Forum Moderators: travelin cat
I use the Macromedia Studio MX products (Dreamweaver, Flash, Fireworks) and Photoshop mostly. I will have to get Virtual PC to run Web Position on it. Other than that, I don't have any programs that are important to me at the moment.
Any advice about possible restrictions in capabilities?
The main reasons I want to switch are:
1. I want to start playing with Final Cut Pro
2. I am tired of the whole Windows platform in terms of instability, computer crashes. All my friends with Macs swear their systems are 100 times more stable and work beautifully for anything they want to accomplish.
Any advice would be be very much appreciated before I make this investment!
Thanks very much,
Laura
Finally Macs are way overpriced
DerekH is right, there have been studies showing that the TCO (total cost of ownership) is generally lower over the life of the Mac.
But besides that, depending on what kind of PC you need/want, and if you would end up buying all the extras that come standard on a Mac, the initial purchase price of the PC can actually end up costing as much as or more than the Mac. When my father-in-law switched, he had some hardware problem with his Mac (that turned out not to even be a problem, just something he didn't understand), and he grumbled something about "could have gotten that $800 Dell." I priced out the Dell to bring it up to parity with his 20" flat-screen iMac (add 20" flat panel monitor, add Firewire ports, add combo CD/DVD writer, etc.), and the Dell priced out at within a few dollars of what he paid for the Mac.
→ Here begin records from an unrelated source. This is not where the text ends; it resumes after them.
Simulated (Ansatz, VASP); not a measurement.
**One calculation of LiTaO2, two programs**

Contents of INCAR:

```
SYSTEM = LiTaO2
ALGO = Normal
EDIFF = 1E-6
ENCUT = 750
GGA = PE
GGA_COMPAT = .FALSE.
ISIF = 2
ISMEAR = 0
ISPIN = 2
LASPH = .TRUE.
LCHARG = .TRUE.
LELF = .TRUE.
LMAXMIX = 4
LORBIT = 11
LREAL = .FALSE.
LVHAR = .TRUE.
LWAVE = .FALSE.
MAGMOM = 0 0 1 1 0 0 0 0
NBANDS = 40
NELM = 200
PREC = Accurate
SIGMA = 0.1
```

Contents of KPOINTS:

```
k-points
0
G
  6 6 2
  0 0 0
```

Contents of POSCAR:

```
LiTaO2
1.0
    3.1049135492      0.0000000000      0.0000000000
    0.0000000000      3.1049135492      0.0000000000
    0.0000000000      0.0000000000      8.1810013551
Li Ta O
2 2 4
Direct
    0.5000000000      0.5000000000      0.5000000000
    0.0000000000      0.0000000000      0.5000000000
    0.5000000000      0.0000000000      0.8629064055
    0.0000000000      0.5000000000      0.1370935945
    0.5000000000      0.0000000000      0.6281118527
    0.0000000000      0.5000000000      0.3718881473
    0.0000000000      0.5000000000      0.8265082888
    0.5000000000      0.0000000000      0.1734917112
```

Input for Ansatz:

That myth really should be retired and put out to pasture. Sure, it was true for a long time, but not anymore.
Another advantage of PC's is the vast amount of shareware available for them. I can find a program (often open source)
Now that the Mac has unix underpinnings and a pretty solid X11 environment, the amount of open source and shareware available has greatly increased. (As a general rule, anything *nix can run on a mac.) Can't beat having the unix developer community available to you. :)
(The downside is that when you check out your design in IE on a Windows machine, it's bound to be horribly disfigured and require all the usual IE-specific hacks to get it working right. But I find it's easier to add IE hacks to standards-based CSS than it is to retrofit IE-specific code to work cross-browser.)